At 2:54 PM -0700 4/23/00, Dave Carmean wrote:
>How much packet fragmentation do folks see in "normal" Internet
>traffic? I.e. where path-MTU discovery hasn't been broken, etc.
>In other words: what should I expect if I were to simply disallow all
>inbound fragments?
>
>Also, at a BayLISA meeting last week, Brent mentioned something about
>fragmentation being used to bypass packet filtering by somehow re-writing
>part of the header during reassembly, and I think he mentioned this as
>being something that Mitnick did as part of attacking Shimomura's machine(s)?
>Was this just the result of a buggy IP stack somewhere interpreting the
>offset field as a signed integer or something equally stupid?
Actually, I think that you have two different parts of the discussion
run together. Simon Cooper (the speaker at the BayLISA meeting)

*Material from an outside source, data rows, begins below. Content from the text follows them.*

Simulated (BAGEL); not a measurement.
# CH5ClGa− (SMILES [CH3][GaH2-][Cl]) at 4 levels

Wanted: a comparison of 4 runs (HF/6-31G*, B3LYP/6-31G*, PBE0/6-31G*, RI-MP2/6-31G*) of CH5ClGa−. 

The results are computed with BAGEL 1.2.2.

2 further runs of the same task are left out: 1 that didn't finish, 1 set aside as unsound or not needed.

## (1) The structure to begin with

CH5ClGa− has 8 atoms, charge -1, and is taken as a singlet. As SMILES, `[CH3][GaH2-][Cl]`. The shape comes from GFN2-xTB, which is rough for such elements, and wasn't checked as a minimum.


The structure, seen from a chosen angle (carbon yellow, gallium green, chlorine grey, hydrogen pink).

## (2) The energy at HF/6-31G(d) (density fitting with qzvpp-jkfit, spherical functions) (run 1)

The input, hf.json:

talked about how someone could use overlapping fragments to attack
badly implemented IP stacks. Later, somebody in the audience asked
how an attack with forged source IP addresses could be carried out,
given that the attacker wouldn't get the response packets back. I
explained that if the response packets were predictable enough (and
they usually are), then the attacker didn't need to see them, and
could hold up their end of the conversation just by guessing what
they were. I then mentioned in passing that this was part of how
Mitnick broke into Tsutomu's machine.
The point I was trying to make had nothing to do with fragmentation,
although fragment abuse is one of the ways you could forge a source
address, given a sufficiently broken IP stack on the target machine;
sorry if I didn't make that clear.
-Brent
--
Brent Chapman Great Circle Associates, Inc.